Federal authorities have charged a second man in the kidnapping of a Danville resident who was found shot to death in 2018. Court records show that investigators believe more people were involved in the alleged plot.
Aron Lee Ethridge, 41, of Henderson, Nevada, was charged by a Vermont grand jury on Thursday for conspiring with a Colorado man to kidnap Gregory Davis, 49, sometime between October 2017 and January 2018.
Ethridge’s co-defendant, Jerry Banks, 34, was also indicted on Thursday for kidnapping Davis from his house in Danville on Jan. 6, 2018 — a day before Davis’ body was found in a snowbank several miles from the residence. Authorities said Davis had been handcuffed and shot in the head and torso.
Police allege that Banks took Davis away while posing as a U.S. Marshal who arrested him on racketeering charges. The Marshals Service later said the agency did not arrest Davis nor did it have any active arrest warrants for him.
Ethridge’s charging document alleges that his conspiracy with Banks took place in Vermont and other places, while Banks was traveling across state lines and the men “used a facility or instrumentality of interstate commerce.” This phrase refers to means of communication from one state to another, such as vehicles, cellphones and the internet.

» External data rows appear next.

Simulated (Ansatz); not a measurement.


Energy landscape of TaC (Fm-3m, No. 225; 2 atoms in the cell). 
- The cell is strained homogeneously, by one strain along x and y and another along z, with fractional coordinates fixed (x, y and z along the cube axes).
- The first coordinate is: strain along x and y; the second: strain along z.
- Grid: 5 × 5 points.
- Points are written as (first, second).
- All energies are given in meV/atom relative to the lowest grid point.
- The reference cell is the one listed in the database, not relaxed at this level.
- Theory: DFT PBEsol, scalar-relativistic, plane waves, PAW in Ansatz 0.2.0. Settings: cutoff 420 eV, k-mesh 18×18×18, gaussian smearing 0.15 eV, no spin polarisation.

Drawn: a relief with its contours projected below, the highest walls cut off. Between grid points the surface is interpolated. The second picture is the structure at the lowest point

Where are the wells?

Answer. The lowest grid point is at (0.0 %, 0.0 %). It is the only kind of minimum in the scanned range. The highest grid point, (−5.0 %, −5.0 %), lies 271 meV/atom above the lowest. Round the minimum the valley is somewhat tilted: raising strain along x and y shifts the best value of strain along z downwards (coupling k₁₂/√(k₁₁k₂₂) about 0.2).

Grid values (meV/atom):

The document lays out the following narrative: Sometime around Jan. 5, 2018, Banks bought a prepaid phone at a Walmart store in Clearfield, Pennsylvania.
Around Jan. 6, 2018, he used the phone to call 911 to report a “fictitious shooting” and knocked on Davis’ door dressed as a U.S. Marshal, claiming to have an arrest warrant for Davis.
And around Jan. 7, 2018, Banks called Ethridge to “inform him that Davis had been successfully kidnapped and murdered.”
In a statement to support Banks’ charge, an FBI special agent said he believes Banks “was paid to kidnap and murder” Davis because police couldn’t find a personal connection between the two men.
The statement added that Banks put down $4,500 in cash for an SUV and added at least $15,000 in cash to his debit card between October 2017 and the first half of 2018, around the time he’d been making less than $500 a week working for a local sheriff.
The FBI didn’t say who police believe paid Banks or masterminded the alleged kidnapping and murder plot. Ethridge’s charging document also states that he conspired with Banks and “others known and unknown” to authorities.
The U.S. Attorney’s Office for the District of Vermont declined to comment when reached on Tuesday about Ethridge’s indictment.
Ethridge was booked at the Northwest State Correctional Facility in St. Albans on Tuesday, according to the Vermont Department of Corrections’ online records. He is scheduled to appear at the federal courthouse in Burlington on Wednesday.
Banks was arrested in Wyoming on April 6. A federal judge in the area has ordered that he be transported to Vermont to face the kidnapping charge. It’s unclear when he will make his first court appearance here.